Half-life is a term that describes the time it takes for half of a given sample of a radioactive substance to decay. Think of it as a clock ticking down to a point where only half of the original substance remains. This concept is crucial in understanding radioactive decay and helps predict the rate at which a radioactive isotope will decay over time.

For the isotope in the original exercise, the half-life is given as \(10^9\) years. This means that in one billion years, only half of the original isotope \(X\) would remain, with the other half having decayed into a stable form \(Y\).

Understanding the half-life allows us to calculate the age of the rocks by using the provided ratio of elements \(X\) and \(Y\). The original ratio \(1:7\) indicates that a significant amount of \(X\) has already decayed into \(Y\), giving us the information we need to calculate the elapsed time.

Exponential decay is the process by which the quantity of a radioactive substance decreases over time at a rate proportional to its current amount. This type of decay is characterized by a gradual reduction, where the rate of decrease slows down as the quantity lessens.

The mathematical formula for radioactive decay is: \[ N = N_0 e^{-\lambda t} \]Where:

• \(N\) is the remaining quantity of the substance at time \(t\)
• \(N_0\) is the initial quantity of the substance
• \(\lambda\) is the decay constant
• \(t\) is the time elapsed

In the context of our exercise, as the decay occurs, the amount of \(X\) steadily declines according to this exponential pattern, with \(Y\) increasing as a result of \(X\)'s decay. Thus, the exponential decay function not only tells us how quickly the substance decays but also allows us to calculate the time when we know the current and initial ratios of the isotopes.

The decay constant \(\lambda\) is a crucial component in the formula for radioactive decay. It is a measure of the probability per unit time that a single atom will decay. A higher decay constant means that the substance decays more quickly.

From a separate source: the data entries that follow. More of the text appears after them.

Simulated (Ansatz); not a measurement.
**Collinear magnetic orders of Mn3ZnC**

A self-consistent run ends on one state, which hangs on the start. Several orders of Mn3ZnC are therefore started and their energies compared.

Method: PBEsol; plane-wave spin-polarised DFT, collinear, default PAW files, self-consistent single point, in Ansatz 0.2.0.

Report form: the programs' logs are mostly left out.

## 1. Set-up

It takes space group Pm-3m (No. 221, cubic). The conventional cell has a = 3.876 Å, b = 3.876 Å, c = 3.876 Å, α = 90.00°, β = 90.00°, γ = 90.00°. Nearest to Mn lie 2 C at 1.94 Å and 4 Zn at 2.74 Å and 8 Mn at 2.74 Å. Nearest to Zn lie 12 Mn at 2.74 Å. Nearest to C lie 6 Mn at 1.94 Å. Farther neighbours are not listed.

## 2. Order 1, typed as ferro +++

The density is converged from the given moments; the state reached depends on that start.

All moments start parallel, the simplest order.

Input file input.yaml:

In our radioactive decay formula, the decay constant is related to the half-life through the relationship:\[ \lambda = \frac{\ln 2}{t_{1/2}} \]This indicates that the decay constant is inversely proportional to the half-life. A longer half-life results in a smaller \(\lambda\), signifying a slower decay rate.

For our isotope \(X\), given the half-life \(10^9\) years, the decay constant can be calculated as:\[ \lambda = \frac{\ln 2}{10^9} \]This value is then used in the exponential decay formula to determine how long it takes for a given amount of isotope \(X\) to decay to the measured ratio of \(1:7\) with \(Y\)..